Proxy
The god thing about encryption is that it hides your data from some else's eyes.
The bad thing about crypto, is that the eyes of the caching servers are now blind.
Content Delivery Networks
CDN are commercial networks of servers all over the world whose only purpose is to cache and distribute your data as quickly as possible.
If that data is encrypted, the CDN will not be able to cache or read anything.
So the first commercial CDNs asked you your public and private keys, the full X.509 certificate. they basically impersonated you.

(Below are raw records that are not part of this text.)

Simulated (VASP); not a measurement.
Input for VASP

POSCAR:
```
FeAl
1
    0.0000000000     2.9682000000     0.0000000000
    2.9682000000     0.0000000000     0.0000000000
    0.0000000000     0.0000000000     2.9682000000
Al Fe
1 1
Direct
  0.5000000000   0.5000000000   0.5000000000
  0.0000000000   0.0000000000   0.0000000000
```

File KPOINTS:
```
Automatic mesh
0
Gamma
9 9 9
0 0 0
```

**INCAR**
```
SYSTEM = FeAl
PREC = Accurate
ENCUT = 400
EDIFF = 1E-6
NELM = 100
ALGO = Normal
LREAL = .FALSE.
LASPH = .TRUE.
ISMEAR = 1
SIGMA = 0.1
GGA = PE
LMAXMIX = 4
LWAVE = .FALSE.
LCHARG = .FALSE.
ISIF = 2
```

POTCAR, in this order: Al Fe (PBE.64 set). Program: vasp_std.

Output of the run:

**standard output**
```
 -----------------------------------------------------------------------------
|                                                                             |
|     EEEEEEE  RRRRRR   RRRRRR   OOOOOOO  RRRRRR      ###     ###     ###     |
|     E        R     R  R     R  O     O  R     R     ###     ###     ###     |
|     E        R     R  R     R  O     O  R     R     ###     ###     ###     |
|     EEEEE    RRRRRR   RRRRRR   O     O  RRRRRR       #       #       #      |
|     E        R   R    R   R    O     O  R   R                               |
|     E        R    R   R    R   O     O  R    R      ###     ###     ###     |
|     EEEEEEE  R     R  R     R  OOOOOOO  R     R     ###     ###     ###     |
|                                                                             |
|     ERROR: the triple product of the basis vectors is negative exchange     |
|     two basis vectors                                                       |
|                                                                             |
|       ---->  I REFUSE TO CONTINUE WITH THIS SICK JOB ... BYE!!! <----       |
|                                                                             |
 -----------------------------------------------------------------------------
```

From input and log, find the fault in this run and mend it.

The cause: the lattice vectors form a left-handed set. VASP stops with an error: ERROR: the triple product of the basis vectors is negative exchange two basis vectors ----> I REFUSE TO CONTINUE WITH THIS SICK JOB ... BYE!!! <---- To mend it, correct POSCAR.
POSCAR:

And you could do nothing but trust them.
Of course, this is ridiculous, so those same companies modified webservers and TLS libraries so that you could kep everything on your servers, but once the key agreement ended, you had to send them the generated key. And they would effectively Man In The Middle you. You still have your keys, you still have to completely trust them.
Secure proxy
I have a (unfinished) proposal for a secure proxy. The basic idea is:
- programmers mark each cachable data.
- the data is sent and stored (encrypted) in proxies, with a cleartext identifier of the resource stored.
- the client gets the data from the proxy, but the key from your server.
The proposal is still unfinished, as I am ironing out the definitions and interactions of explicit and transparent proxies.
In this CDNs are not strictly considered yet, and I will have to include that, too.
So a lot more work here, but a protocol-level secure caching proxy/CDN mechanism? Who would not like that?